Liverpool Lime Street Station remains closed: Here’s 5 reasons why Runcorn ain’t so bad!
Since the wall collapse at Liverpool Lime Street Station last week, commuters, visitors and footy fans alike have faced travel chaos trying to reorganise their journeys to and from our amazing city.
Rail replacement buses have been blazing a trail trying to get passengers to other stations around the region, such as Runcorn, Liverpool South Parkway and Huyton, as the clear up work begins. This is the official explanation from National Rail Enquiries about the incident:
Damage caused by a wall collapsing onto the track between Liverpool Lime Street and Edge Hill means that trains are currently unable to run to or from Liverpool Lime Street Station.

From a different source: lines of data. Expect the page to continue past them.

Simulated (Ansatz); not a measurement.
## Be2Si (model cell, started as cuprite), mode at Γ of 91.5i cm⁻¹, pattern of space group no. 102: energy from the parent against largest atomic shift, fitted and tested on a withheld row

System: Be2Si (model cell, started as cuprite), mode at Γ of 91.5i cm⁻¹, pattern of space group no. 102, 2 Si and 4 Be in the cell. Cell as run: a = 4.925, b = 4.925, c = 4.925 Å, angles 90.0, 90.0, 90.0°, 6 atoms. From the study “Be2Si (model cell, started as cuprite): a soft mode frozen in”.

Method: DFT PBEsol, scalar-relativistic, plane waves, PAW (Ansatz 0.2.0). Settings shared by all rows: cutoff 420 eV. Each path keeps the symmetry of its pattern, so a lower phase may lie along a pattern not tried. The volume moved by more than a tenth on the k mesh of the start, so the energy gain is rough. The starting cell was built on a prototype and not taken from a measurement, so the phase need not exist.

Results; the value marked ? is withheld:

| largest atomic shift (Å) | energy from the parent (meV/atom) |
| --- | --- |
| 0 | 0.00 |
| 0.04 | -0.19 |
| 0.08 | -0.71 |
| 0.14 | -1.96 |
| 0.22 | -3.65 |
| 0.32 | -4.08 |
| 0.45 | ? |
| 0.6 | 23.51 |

The collapse of the wall sent rubble across all four railway lines damaging the overhead wires in the process. An extensive clear-up needs to take place to make the location safe before repairs to the overhead wires can be undertaken.
Reports from Network Rail indicate that the line may not re-open until start of service on Thursday 9 March 2017. This is pretty rubbish news for any regular train travellers, but wait a sec, it’s not all doom and gloom because while one of our busiest routes, the West Coast Mainline Service, is now stopping and starting journeys from Runcorn, we’ve found out loads of cool stuff about this not-so-little industrial town!
Here’s 5 things we’ve learned about Runcorn since the wall came tumbling down
1 – The Runcorn Bridge isn’t called the Runcorn Bridge
The Silver Jubilee Bridge (or Runcorn Bridge as it’s known in Liverpool) is the lowest bridge crossing the River Mersey and will soon be joined by the Mersey Gateway Bridge, a six lane toll crossing that is supposed to help ease the constant congestion. Pretty though isn’t it?
2 – Runcorn has got a castle, well kind of
Runcorn has got it’s own castle! Okay in all fairness it’s actually just ruins that are left now, but the top of Halton Hill used to be crowned by Halton Castle, and the views from up there are amazing. (Not to be confused by the pub in West Derby Village with the same name).
3 – Runcorn has an amazing theatre, The Brindley
The Brindley Theatre is theatre and arts centre which opened in 2004 and attracts some of the countries top acts. In March alone you can catch Jason Manford’s Comedy Club, Shakespeare’s Hamlet and a host of musicals. Stunning venue! Find out more here.
4 – Runcorn is dead famous
We all love a little brag about Liverpool’s famous landmarks, St George’s Hall popping up in Fantastic Beasts and whatnot, but did you know Runcorn has been the setting for a number of small screen hits? Two Pints of Larger and a Packet of Crisps, Mersey Beat and Drop Dead Gorgeous were all set in the town and highlighted various pubs and landmarks. Ooooh check you out!
5 – Sporting legends are born in Runcorn
Runcorn Town has a history of churning out some impressive sporting heroes over the years. From Footballers Graham Abel who played for Chester and Crewe and Scott Brown who went on to play for Accrington Stanley (who are they?) as well as Olympic Bronze medal-winning boxer Robin Reid and cyclist Lorna Webb. Not a bad place to get a foot on the ladder!
Despite Runcorn being pretty cool, we’re hoping that normal service resumes at Liverpool Lime Street Station asap. For those travelling to the city for MCM Comic Con and sporting fixtures, please check out National Rail Enquiries throughout the week for regular updates.